A strong cast fights a losing battle against subpar material in this ramshackle drama.
The JudgeDirector: David Dobkin
Cast: Robert Downey Jr., Robert Duvall, Vera Farmiga, Leighton Meester, Dax Shepard, Emma Tremblay, Billy Bob Thornton, Vincent D’Onofrio, Jeremy Strong, David Krumholtz
Studio: Warner Bros.
US date: 2014-10-10 (General release)
UK date: 2014-10-17 (General release)
The Judge offers little that feels like an original movie. It has actors and dialogue, conflict and locations, but it's so vaguely familiar at every turn that watching it is like trying to decipher a blurred Xerox copy.

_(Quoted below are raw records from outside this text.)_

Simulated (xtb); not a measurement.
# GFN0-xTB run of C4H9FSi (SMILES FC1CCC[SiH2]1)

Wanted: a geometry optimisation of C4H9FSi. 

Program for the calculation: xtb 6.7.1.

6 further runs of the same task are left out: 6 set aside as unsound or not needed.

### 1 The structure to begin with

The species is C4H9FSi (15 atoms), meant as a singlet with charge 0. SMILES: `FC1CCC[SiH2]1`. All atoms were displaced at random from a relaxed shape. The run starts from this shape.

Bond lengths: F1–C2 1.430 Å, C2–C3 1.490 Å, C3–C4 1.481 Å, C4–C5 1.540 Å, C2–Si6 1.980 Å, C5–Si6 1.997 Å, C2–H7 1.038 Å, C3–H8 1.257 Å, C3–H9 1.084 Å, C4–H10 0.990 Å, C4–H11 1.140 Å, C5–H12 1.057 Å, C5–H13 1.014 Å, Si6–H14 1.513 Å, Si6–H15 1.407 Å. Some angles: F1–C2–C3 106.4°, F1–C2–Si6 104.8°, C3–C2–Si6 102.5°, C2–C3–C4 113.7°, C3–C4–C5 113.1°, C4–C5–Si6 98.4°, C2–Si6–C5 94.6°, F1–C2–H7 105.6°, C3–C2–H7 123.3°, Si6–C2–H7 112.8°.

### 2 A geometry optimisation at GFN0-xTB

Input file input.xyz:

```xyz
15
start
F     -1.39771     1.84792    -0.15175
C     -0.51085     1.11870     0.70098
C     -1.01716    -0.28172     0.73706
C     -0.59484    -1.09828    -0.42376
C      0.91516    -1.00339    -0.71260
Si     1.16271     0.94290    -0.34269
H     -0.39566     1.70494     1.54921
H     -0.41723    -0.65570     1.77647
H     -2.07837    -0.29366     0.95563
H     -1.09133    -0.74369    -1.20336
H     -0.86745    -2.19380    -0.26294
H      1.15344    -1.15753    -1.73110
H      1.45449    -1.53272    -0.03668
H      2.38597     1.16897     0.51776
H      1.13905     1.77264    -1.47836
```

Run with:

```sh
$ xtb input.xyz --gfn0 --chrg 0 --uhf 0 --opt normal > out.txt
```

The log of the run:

Hank Palmer In another of the slightly snoozy roles Robert Downey Jr. has been taking since Tony Stark first blasted into the sky over Afghanistan (The Soloist, Due Date). A motor-mouthed Chicago defense attorney doing his best to forget the small Indiana town where he grew up and the family he left behind, he prefers to subvert justice and piss on the law, as all defense lawyers in these sorts of stories do (his first act in the film is literally to urinate on the opposing counsel). On cue, Hank gets a call from home: Mom’s dead. He returns for the funeral, reunites with his charmingly eccentric family, and learns about the values he's ignored for so long.
Only that’s not all. After spending a little awkward time with his brothers Glen (Vincent D’Onofrio) and Dale (Jeremy Strong), Hank is all ready to zip back home to water his highly symbolic hydrangeas, finish divorcing his wife, and figure out how to raise his button-nosed moppet of a daughter (Lauren Palmer). Just before he leaves, his father, Judge Palmer (Robert Duvall) is charged with murdering a local druggie. This sets up for a standard courtroom drama, along with a cross-generational conflict. Frankly, the sight of the hyper-verbal Downey squaring off against the grounded Duvall might even make you think that The Judge will supremely enjoyable nonsense.
But like an overanxious TV pitchman, Nick Schenk and Bill Dubuque’s screenplay can’t stop coming at you, shouting, "Wait, there’s more!" On top of this foundation, the piles on mysterious paternity, an unknown illness, a mentally challenged brother (that would be Dale, with his ever-present movie camera), and more backstory than your average miniseries. With all the secondary storylines and characters jostling for attention, director David Dobkin loses track of where the film might have started. Instead, it barrels towards thunderous legal and familial verdicts, lopped-off subplots and inconsistencies be damned.
Such disorder might have worked in the movie for which Dobkin is best known, Wedding Crashers, wherein he framed Vince Vaughn and Owen Wilson at the peak of their bro-comic powers. His approach in The Judge is similarly broad, overselling every joke and sentimentalizing everything else. The overstatement isn't helped by Janusz Kaminski’s cinematography, which lacquers every shot in a faux quality-film glow, forgetting that Indiana towns tend not to be surrounded by forested mountains.
It’s a shame, as most of the cast members put in great effort to elevate the dross they're handed. The expertly manic Downey looks annoyed as any old gunslinger might when forced to deploy his skills against the invariably dim-witted. You might call it showboating if he weren’t so superb at it. Vera Farmiga stretches out a depressingly rote and chauvinistic role, the sass-talking restaurateur and Hank's old girlfriend who just so happens to still be single and pining after him. Billy Bob Thornton goes quiet and mysterious to breathe life into his predictable prosecutor role. It appears that the makers knew when to stand back and give their remarkably A-list roster room to maneuver: if only that had been enough.